This distress should be taken seriously. Well-intentioned childcare workers and teachers may encourage parents to make a quick dash or try to distract a child from their distress - but this often makes things worse. So, what should you do?
* Show empathy - It's important to understand that children aren't manipulative or being difficult on purpose. Their feelings are genuine and should not be dismissed. Acknowledge their distress. Reassure them and let them know that you are there for them.
* Spend time with them - Unless you have to leave at a certain time, it is not better to make a quick dash and leave your child crying if you can stay for a while and help comfort them. If you do have to leave by a specific time, consider arriving earlier, to allow for a slower drop off.
* Details - Before the transition, talk about details of the change as much as possible. This way your child will know what to expect.

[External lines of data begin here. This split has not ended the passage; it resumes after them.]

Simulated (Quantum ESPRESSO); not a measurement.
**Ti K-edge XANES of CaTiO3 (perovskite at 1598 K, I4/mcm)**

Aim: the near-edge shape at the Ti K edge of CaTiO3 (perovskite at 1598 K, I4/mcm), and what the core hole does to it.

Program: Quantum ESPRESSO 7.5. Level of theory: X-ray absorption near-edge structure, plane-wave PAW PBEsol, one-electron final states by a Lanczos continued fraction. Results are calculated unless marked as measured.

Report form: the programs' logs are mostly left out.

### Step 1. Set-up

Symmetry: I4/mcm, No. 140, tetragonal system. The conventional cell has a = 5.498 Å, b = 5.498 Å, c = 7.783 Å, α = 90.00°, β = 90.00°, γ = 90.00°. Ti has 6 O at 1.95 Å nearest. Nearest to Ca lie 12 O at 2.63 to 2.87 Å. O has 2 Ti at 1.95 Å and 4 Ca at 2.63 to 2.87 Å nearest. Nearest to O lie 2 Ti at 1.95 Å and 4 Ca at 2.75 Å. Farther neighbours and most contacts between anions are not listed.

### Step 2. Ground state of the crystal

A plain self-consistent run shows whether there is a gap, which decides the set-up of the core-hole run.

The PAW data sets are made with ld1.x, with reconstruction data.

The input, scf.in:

* Prior exposure - Introduce your child to the new environment/person/routine BEFORE it actually happens, e.g. visit their new kindy and teacher at least 3-4 times before commencing.
* Provide pictures - Show your child pictures of where they are going/what they are doing/new people beforehand.
* Transitional objects - Pack their bag with hugs and kisses, a photo book, a comfort toy.
* Consider who does the drop off - Children of all ages are usually ‘better’ at the drop off if it is not the primary attachment figure dropping them off. If someone else is available to do drop offs, it may be calmer and more successful.
* Manage your own emotions - Babies and children pick up on our anxieties and emotions. Aim to be as calm and positive as you can.